Whether they were promised them or not, the Kasnazanis were never given positions in the interim Iraqi government. Nehro, however, remained active in post-Saddam Iraq. His 6,000-strong private security firm, the Iraqi Establishments Protection Company (IEPC), was one of the few Iraqi companies that participated in early reconstruction efforts, operating as the primary protector of the country’s oil fields. Politically, Kasnazani’s party, the CINU, made its debut in the 2005 parliamentary elections by fielding a 275-member slate of candidates. In January 2009, CINU gained two seats in Anbar province.
Like its purported leader, CINU has a murky history. According to dispatches from Time Magazine, the coalition was originally a ragtag band of anti-Saddamists first seen brandishing AK-47s and cheering as Marines tore down a statue of the ousted Iraqi dictator in April 2003. At that time, CINU was reportedly united with, and armed by, the U.S. Army; a coalescence that the Iraqi militia allegedly used to loot Iraqi villages. Ms. Bitar says that the coalition’s forces have now swelled to some 150,000 soldiers. Kazimi claims that CINU has been equipped with weapons that were purchased by CIA money paid to the Kasnazanis in 2003 (this is not unusual—Jalal Talabani, the current Iraqi President and another former U.S. operative, also used agency money to buy weapons on the black market and prepare his Kurdish peshmerga forces for Saddam’s overthrow).

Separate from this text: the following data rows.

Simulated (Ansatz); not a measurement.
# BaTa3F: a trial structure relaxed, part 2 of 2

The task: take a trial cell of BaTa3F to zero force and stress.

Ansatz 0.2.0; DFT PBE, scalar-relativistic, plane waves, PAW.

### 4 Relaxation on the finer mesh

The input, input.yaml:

Sixteen months ago, Janet Bitar was finishing a four-year stint in Baghdad’s Joint Command Center, where she served as a liaison between the Iraqi army and former U.S. coalition commanders General George Casey and Lieutenant General Thomas Metz. Her work had caught the attention of several Iraqi political and military leaders, including Kasnazani. “He heard about the ways in which I was contributing to our mission there,” she recounts. As a result, Ms. Bitar was summoned to Amman, Jordan—home of Kasnazani’s wife and young son—to meet the would-be candidate. “He impressed me,” she says. Kasnazani told her of his political aspirations, and that he needed someone to help “bring his profile up” in the States.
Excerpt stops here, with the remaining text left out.